This is the mail archive of the
mailing list for the GCC project.
Re: [PATCH] Fix PR target/28946
- From: Roger Sayle <roger at eyesopen dot com>
- To: "H. J. Lu" <hjl at lucon dot org>
- Cc: Uros Bizjak <ubizjak at gmail dot com>, <gcc-patches at gcc dot gnu dot org>
- Date: Tue, 5 Sep 2006 10:19:23 -0600 (MDT)
- Subject: Re: [PATCH] Fix PR target/28946
On Tue, 5 Sep 2006, H. J. Lu wrote:
> As I have pointed out in the bug report, some recent processors need
> the extra "testl %eax, %eax" here
> shrl $5, %eax
> testl %eax, %eax
> to avoid partial flag register stall since a shift instruction may
> not set flag register since shift count may be 0.

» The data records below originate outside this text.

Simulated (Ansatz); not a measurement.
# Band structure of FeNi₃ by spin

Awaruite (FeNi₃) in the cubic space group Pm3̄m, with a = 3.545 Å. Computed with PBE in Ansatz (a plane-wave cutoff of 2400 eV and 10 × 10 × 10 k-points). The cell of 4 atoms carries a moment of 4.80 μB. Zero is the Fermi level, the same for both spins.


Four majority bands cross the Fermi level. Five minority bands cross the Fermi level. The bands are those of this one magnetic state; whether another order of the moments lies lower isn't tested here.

I think we're converging on a backend solution, that should allow the
use or omission of the "testl" (after shifts by constants) to be x86
family specific. For example, when optimizing for size, it should be
reasonable to omit "testl", provided the shift count is always known
to be non-zero. One would hope that the i386 backend never currently
emits a shift with an immediate bit count operand of zero, but stranger
things have been known to happen. Hence if the solution is a new
pattern like the ARM has, or a new peephole2, it can be guarded with
"optimize_size || !TARGET_PARTIAL_REG_STALL" (or whatever).
I'd personally also like to see these shift-comparisons canonicalized to
simple comparisons against constants, but that may requires some buy-in
and support from the ARM folks and other potentially affected backends.
Perhaps something for 4.3, and not for fixing this 4.0/4.1 regression.